The community group WATER Northern Rivers Alliance has warned the incoming Rous councillors* to evaluate the facts, as the previous councillors did, rather than rely solely on public opinion gathered in a push-poll: ‘Do you want to drink poo water or do you want a new dam?’

Hugh Nicholson of WATER Northern Rivers says when the newly appointed members of Rous County Council first meet on February 16, they will be on a steep learning curve.

‘The vote in December 2020 by Rous councillors to move ahead with a variety of water sources, without the Dunoon Dam, came after the councillors were alerted to information which had been withheld by Rous CC management,’ he said.

The Cultural Heritage Impact Assessment 2013 is available to be downloaded in a redacted form, on the Rous website.

Cultural Heritage Impact Assessment

Mr Nicholson says that evidence from eminent archaeologist, Dr Douglas Hobbs, in the Cultural Heritage Impact Assessment 2013, had not been shown to the councillors. ‘When they became aware of the national significance of the area to be destroyed by the proposed Dunoon Dam, it was a vote changer.’

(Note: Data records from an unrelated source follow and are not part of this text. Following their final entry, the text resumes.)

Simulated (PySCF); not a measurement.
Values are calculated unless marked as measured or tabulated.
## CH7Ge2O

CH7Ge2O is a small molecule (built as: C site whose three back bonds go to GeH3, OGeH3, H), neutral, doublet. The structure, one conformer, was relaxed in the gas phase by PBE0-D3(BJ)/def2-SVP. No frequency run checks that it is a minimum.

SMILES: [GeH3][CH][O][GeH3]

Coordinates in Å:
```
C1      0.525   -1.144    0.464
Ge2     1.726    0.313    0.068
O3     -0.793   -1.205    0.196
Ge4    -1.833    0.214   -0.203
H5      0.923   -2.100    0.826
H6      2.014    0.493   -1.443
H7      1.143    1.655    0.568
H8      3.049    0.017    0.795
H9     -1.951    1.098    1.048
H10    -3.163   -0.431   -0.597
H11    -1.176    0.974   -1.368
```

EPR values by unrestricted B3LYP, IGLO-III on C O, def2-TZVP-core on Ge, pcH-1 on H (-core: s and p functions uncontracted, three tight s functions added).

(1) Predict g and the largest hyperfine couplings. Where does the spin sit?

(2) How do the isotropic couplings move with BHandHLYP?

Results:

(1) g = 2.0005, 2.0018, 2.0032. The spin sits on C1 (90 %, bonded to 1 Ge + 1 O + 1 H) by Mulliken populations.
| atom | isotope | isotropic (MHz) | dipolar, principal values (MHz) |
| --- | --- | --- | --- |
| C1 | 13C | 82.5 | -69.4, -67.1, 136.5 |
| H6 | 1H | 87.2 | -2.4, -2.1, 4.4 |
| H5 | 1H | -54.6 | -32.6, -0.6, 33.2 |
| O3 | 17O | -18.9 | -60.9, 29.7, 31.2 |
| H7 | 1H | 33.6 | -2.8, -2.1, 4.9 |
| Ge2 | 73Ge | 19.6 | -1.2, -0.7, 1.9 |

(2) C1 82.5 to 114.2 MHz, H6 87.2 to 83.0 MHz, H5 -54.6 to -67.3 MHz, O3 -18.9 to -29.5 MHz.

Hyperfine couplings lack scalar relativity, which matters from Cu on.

In a comment to pro-dammers, the previous Chair of Rous CC, Keith Williams, said they need to consider the 436 pages of a highly qualified archaeologist’s detailed study like he did. ‘It’s now publicly available on the Rous website in a de-identified form following negotiations I undertook with the Traditional Custodians,’ said Mr Williams.

Mr Nicholson told The Echo that more than 25 pre-European burial mounds would be drowned under many metres of water. ‘Would those pushing the dam be so cavalier if it was their community’s cemetery being destroyed so tourists on the coast can have a 20-minute shower?

The importance of multiple water sources

‘Meanwhile, policy decisions from the State Government are emphasizing the importance of choosing multiple water sources, as a safer option in the face of climate change, than a single large dam,’ he said.

‘This policy also affected the Rous councillors in their decision in December 2020. We have to hope the incoming Rous councillors will read the evidence and listen to the facts before making any decision which will affect our future water security,’ said Mr Nicholson.

A copy of the Ainsworth Heritage Preliminary Cultural Heritage Impact Assessment May 2013 can be found on the Rous County Council website.

* Byron Shire Council is yet to elect Rous County Council representatives.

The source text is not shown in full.